Looking back, it seems astonish-ing that the metropolitan middle classes took so long to embrace beer snobbery. The craft beer habit combines the characteristics of three long-established sources of small-scale social distinction: the farmer’s market, the tasting, and the sweet little café one knows.
Take the farmer’s-market side first. Even in the age of climate change, and after all those competitions in which some unlabelled bottle from Sussex defeats the best of Champagne, very few places in Britain can claim a local wine. But if you live in a city, or even a large town, you are by now guaranteed to have several local microbreweries.
It’s more than ten years since the arrival of progressive beer duty, which made tiny breweries an attractive economic proposition, but the growth in their numbers shows no sign of slowing down. The beer writer Pete Brown reckons we now have more breweries than at any time since the 1940s. My slice of south-east London, which is admittedly rich in both railway arches and foolishly trendy people, is up to at least eight. Each has its own specials, small batches, open days and seasonal experiments — endless opportunities to discover new locally sourced flavours, and to display your neighbourhood solidarity and savvy. Repeat after me: ‘I was going to bring a bottle of wine, but the brewery around the corner has just done a batch of these…’
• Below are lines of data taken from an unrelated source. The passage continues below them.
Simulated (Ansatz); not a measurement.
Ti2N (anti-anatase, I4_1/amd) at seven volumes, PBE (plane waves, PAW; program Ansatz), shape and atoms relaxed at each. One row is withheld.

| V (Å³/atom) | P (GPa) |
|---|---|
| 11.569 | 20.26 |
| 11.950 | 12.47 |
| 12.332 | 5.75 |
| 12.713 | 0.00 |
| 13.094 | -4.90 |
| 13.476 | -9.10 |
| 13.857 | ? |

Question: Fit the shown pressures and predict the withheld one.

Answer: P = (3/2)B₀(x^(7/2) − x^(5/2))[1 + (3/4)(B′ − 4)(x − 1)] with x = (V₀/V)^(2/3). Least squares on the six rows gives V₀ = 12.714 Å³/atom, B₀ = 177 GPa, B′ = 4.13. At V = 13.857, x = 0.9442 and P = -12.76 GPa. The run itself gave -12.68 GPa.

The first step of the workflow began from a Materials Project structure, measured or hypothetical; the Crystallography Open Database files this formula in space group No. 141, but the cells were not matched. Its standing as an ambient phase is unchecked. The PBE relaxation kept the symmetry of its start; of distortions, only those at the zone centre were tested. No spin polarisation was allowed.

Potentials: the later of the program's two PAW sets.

There’s even a craft-beer equivalent of the vegetable box scheme: Deskbeers (www.deskbeers.com), which from £36 a week will send you a weekly Friday-afternoon selection from ‘the best of small and independent breweries in London and the UK’. It promises ‘an event in your office that enables conversation, bonding and companionship to happen each and every week’, which summons a mental image of a very specific sort of office, especially once you notice how keen it is to promote its Twitter handle and that it so far only delivers to London and Brighton postcodes.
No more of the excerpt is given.